Sluggishness at home one reason for higher exports

T Bhanu

It is not often and across the board that we achieve, let alone surpass, export targets. But that is precisely what happened last year when India’s overall exports grew by 20 per cent against the target of 18 per cent. What is more, this commendable performance once again goes to show that the old economy has not lost all its sheen, for the export basket mainly comprised products from the old, trusted industry sectors. Though precise sector-wise break-up is not available, capital goods have also had their significant share in the scheme of things.

A review compiled by the Confederation of Indian Industry (CII) in respect of 45 exporting sectors observed that, 16 reported excellent growth of more than 20 per cent during the period April-March 2000-01. Textiles machinery led exports from the capital goods sector with 51 per cent followed by air & gas compressors (9 per cent).

On the face a wonderful overall performance on the export front, one is bound to hurriedly come to the conclusion that those sectors which have improved their exports surely must have also done well in the domestic market. Unfortunately, that is not the case. In several cases, industries were driven to the export market thanks to an anticipated sluggishness back home. Power cables, transformers, transmission line towers, motor stampings, motor starters and switchgears, inter alia, recorded negative growth in production during the last year. The capital goods sector was, therefore, no exception to the rule.

The review pointed out that even though several segments are on the growth path, there are some like electrical machinery and equipment industry, auto, consumer electronics, electronic equipment etc., which have gone into reverse gear. The contraction in consumption, excess capacity in several industries, competition from cheap imports and non-implementation of sector packages have been cited as the major reasons for the adverse impact on the industry.

Paying, as it were, for the past sins of over-capacity build-up coupled with inefficiency in production, scores of units found the going tough. The “export or perish” slogan is perhaps all the more relevant today as industry grapples with harsh realities in the market. There are no more stiff tariff barriers as were available, say, a decade ago, and if anything, import duties can only come down to at least what are called the Asian levels.

This means industry, per force, has to be all the more competitive, price and quality conscious and stick to delivery schedules. It has to sharpen its skills if it wants to be a major player in the global arena. During the licence-permit Raj, it was not uncommon that a fully entrenched engineering giant seeking a letter of intent from the government to manufacture, of all things, shoe uppers!

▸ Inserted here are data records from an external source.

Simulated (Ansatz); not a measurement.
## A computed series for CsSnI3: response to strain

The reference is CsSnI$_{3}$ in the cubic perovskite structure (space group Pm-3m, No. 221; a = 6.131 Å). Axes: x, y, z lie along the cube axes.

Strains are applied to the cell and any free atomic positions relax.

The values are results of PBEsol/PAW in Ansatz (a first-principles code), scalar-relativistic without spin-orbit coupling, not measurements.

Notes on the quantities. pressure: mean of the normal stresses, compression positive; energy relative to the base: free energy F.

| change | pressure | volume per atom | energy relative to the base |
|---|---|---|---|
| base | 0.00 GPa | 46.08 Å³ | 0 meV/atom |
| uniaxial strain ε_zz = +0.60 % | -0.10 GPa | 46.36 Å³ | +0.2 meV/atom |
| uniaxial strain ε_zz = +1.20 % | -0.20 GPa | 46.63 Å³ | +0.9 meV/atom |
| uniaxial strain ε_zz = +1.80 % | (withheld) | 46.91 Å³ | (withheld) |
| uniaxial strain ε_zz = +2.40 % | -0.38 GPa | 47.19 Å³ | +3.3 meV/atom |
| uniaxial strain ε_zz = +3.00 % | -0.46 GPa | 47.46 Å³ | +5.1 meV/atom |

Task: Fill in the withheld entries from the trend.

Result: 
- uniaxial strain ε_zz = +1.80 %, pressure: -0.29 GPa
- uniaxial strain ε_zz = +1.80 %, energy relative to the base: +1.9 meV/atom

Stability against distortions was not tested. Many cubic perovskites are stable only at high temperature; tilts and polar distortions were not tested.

The name of the game then was to pre-empt capacities, but in certain cases this became an Albatross around their necks. Project imports at zero or extremely low levels of import duty have also impacted the indigenous industry adversely.

But a turnaround is only to be expected. Industry is going all out to optimise efficiency levels, by inducting latest technology and the increasing use of infotech-enabled services. Properly utilised, IT as a tool can go a long way to bring about the desired benefits in a competitive environment, provided adequate investment is forthcoming.

It is, therefore, no longer a question of the old versus the new economy. The old can go hand in hand with the new.